Friday, October 3, 2008

Could the eagle be winning??

Could I possibly be becoming more and more American without even realizing it? Those first months after moving here permanently seem such a long time ago now and the battles to assimilate new customs, traditions and just plain make myself understood have faded to a dim memory. The fear of driving somewhere on the right-hand side of the road, amongst streets and freeways I had no knowledge of, to stores that had unfamiliar sounding names, has disappeared like the mist in a brilliant sun.

America was quite a fearful place, where people not only spoke with a strange accent, but to my mind, spoke the most appalling English. I flew from Melbourne, Australia to Los Angeles, then on to San Francisco. In Los Angeles I thought I may have boarded the wrong plane back in Australia. Why, oh, why were all the signs in Spanish, a language I didn't speak, nor understand at all? I shook my head in disbelief and somehow managed to find my way to the correct gate for San Francisco. My excitement was quite palpable as I had flown out of a drizzly, wet Autumn Melbourne day to a sun-filled, sweet-smelling Spring day in the Northern Hemishere. I was greeted at the airport by the man I loved, who had filled most of the house with flowers to welcome me. Life was gong to be so perfect, in this land of the great bald eagle.

Anyone who migrates to another country permanently, knows that there will be hardship and adjustment. I was fully prepared for this (or thought I was) but I had never factored in that people wouldn't understand the way I spoke, nor me understand them. Surely this was a English speaking nation and there wouldn't be too many differences??? More than anything the grammatical incorrectness jarred me constantly. Nobody used adverbs at all!! Drive slow, walk quick - where was the -ly?? Things weren't broken, but broke, which conjured up a vision of a washing machine with no money......... People were having the funnest day, bestest dinners and a lunch date had been so fun. If it is possible for one's ears to hurt without an earache, mine did.

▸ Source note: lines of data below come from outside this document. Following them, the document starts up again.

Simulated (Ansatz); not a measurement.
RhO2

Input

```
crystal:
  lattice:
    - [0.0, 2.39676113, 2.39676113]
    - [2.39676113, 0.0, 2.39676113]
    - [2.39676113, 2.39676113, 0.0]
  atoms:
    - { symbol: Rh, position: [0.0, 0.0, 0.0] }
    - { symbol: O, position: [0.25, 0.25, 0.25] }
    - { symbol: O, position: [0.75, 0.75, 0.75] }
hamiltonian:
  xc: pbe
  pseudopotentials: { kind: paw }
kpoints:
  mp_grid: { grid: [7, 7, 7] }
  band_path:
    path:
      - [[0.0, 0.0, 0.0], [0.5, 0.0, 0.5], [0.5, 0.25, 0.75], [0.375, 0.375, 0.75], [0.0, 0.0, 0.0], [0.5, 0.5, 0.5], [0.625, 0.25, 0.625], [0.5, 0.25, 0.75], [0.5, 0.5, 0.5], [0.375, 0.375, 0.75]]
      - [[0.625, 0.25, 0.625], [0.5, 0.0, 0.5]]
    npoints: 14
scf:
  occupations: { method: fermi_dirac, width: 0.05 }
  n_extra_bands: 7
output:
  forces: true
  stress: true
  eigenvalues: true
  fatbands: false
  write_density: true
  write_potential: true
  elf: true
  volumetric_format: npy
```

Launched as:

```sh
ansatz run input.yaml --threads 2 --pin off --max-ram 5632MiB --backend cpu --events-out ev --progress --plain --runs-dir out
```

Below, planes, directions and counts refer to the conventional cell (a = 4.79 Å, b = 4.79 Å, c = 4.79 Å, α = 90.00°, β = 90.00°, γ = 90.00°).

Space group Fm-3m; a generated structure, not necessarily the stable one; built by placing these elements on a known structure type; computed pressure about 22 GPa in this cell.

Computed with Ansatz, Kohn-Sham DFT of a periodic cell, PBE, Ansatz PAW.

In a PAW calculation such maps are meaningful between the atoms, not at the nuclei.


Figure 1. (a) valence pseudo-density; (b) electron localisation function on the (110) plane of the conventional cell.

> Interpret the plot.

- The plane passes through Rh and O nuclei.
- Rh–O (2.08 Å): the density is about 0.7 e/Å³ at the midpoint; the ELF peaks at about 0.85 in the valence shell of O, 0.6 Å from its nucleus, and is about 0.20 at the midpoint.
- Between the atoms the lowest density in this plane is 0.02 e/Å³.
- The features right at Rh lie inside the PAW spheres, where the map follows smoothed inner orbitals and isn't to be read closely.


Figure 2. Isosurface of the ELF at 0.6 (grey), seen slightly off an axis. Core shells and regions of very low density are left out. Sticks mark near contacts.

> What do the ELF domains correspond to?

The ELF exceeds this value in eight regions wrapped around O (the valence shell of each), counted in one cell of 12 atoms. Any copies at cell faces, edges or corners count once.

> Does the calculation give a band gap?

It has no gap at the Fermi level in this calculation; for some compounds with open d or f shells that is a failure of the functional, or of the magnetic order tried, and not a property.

When it came to writing checks, I wanted to scratch out check and use a cheque, queues were lines, and a term like off of the freeway just sounded plain wrong. Phone calls were impossible to make because area codes changed every few miles, and not knowing the layout of where I was living, how could I know which area code belonged to a store or a person. This was well before the internet and Google, and The Yellow Pages only covered one's immediate area within the one area code. How would I even get a phone book with different area codes?? When asked how people were, they were good. I thought that referred to their character not health, and was totally confused, even though I assumed they were telling me they felt well.

And so the years passed as I assimilated, quite quickly, as it turns out. So many wonderful, generous people have entered my life here in the United States. I gained confidence in my driving on the "wrong" side of the road, obtained a GPS just for good measure, moved to a small town, just like in the movies, joined clubs of all kinds, and generally felt like a native. I drive slow, and every now and then, when I don't concentrate and someone asks me how I am, I say "I'm good!!". As yet I haven't driven off of the freeway, nor taken the glass off of the table, but I am sure that is only temporary and one day I will. My ears don't hurt any more and I believe it is totally because the American people are speaking better English than they did when I landed here. They are a wonderful people, these Americans. They welcome strangers and make them feel at home, always with a bright smile and a cheery "Have a nice day!".

This great land is my home now and I have a deep love for it. It has grown on me, enveloped me and treated me kindly as well as given me some of the most wonderful friends a person could ever hope to meet. At a time in the world when so many people like to criticize the US, I want to acknowledge my growing love, admiration and respect for a country I now call home.

1 comment:

Coombe Cushion Creator said...

You have a very articulate style, flows well. I have learnt more about your assimilation than I knew before. You even write with a gentle sense of humour, which I like. Keep putting pen to paper (or is it finger to keyboard??)